Published: October 5th 2009
Details: Hardcover 461 pages
My grade: 3/5
A prequel to Graceling, also featuring a heroine with paranormal abilities set in the Seven Kingdoms. It is not as good though, as it focuses more on a looming civil war rather than the love story. Still a quick and enjoyable read.
See my full review here:
Fire, Graceling’s prequel-ish companion book, takes place across the mountains to the east of the seven kingdoms, in a rocky, war-torn land called the Dells.
Beautiful creatures called monsters live in the Dells. Monsters have the shape of normal animals: mountain lions, dragonflies, horses, fish. But the hair or scales or feathers of monsters are gorgeously colored– fuchsia, turquoise, sparkly bronze, iridescent green– and their minds have the power to control the minds of humans.
Seventeen-year-old Fire is the last remaining human-shaped monster in the Dells. Gorgeously monstrous in body and mind but with a human appreciation of right and wrong, she is hated and mistrusted by just about everyone, and this book is her story.

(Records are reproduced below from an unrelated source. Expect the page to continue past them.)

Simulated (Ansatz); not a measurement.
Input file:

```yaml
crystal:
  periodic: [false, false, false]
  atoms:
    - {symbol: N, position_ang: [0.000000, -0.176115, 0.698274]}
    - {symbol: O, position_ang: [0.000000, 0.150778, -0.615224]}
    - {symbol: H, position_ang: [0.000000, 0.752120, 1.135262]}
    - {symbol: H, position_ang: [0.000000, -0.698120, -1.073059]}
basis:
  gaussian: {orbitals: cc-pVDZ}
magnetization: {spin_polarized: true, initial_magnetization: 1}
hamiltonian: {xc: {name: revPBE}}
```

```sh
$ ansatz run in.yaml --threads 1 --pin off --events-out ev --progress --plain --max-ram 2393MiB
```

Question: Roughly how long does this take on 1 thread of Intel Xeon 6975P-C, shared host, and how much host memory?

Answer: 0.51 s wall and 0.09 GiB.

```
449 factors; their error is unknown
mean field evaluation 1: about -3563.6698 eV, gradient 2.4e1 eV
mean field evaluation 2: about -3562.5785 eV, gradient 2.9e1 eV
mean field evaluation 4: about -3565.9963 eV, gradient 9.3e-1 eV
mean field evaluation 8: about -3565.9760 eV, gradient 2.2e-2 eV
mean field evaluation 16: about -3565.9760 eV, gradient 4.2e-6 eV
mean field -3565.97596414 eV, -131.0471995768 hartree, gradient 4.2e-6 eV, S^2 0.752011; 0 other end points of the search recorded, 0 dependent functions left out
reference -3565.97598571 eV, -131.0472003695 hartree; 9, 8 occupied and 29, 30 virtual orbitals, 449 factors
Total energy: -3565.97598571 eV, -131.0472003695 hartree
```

Wondering what makes it a companion book/prequel? Fire takes place 30-some years before Graceling and has one cross-over character with Graceling, a small boy with strange two-colored eyes who comes from no-one-knows-where, and who has a peculiar ability that Graceling readers will find familiar and disturbing…
This is the second book in The Seven Kingdoms Trilogy by Kristin Cashore. I devoured the first book Graceling, and for that reason was surprised that I didn’t feel as much for Fire.
This book is not continuing the story of Graceling. Instead it is a prequel, and set in another kingdom all together. As mentioned in the synopsis above, there is one character from Graceling that appears in this book, but apart from that, as the environment and the characters are completely new, it does feel like a stand-alone book.
So I’ll try to get at why exactly I wasn’t as fond of this book as I was of Graceling.
Firstly, I think it is because the main character Fire is gorgeous, I mean, she is literally so beautiful that it is a problem to her as everyone she meets gets swept away (one way or another) by her beauty. Cashore does do a good job of portraying how that can actually be a problem, and so I do see her issues with her beauty, and of course the danger she’s constantly under, by being a monster. But it is still hard to relate to someone so breathtaking beautiful. I personally like heroines who have flaws, and more human so to speak.
Another reason is because this book is more political than Graceling. While Graceling is focused on a coming-of age story of the heroine Katsa, this book is more focused on the underlying movements of a kingdom nearing towards war. It does portray Fire getting stronger and more secure of how to use her paranormal abilities, just as in Graceling, but somehow the other elements of a looming war overshadows that. It is interesting to have a looming war provided as a background to the story, but I would have liked that as a mere background, and the story itself to be more focused on character development.
There are quite a few supporting characters in the royal court where Fire spends most of her time in the book, but for some reason they seemed pretty one-dimensional to me, and I really didn’t care what was happening to them.
I did care about the romance though, which is slowly growing throughout the book, and I rooted for the guy. However, I was constantly wishing for them to have more time together. He was far too busy, always going somewhere else, and sometimes I had a hard time not just skipping through the pages to get to the next section of them together.
In saying all this, I still read this book quickly, so it was definitely a good fun read. It just didn’t quite live up to my expectations after having read Graceling, that’s all.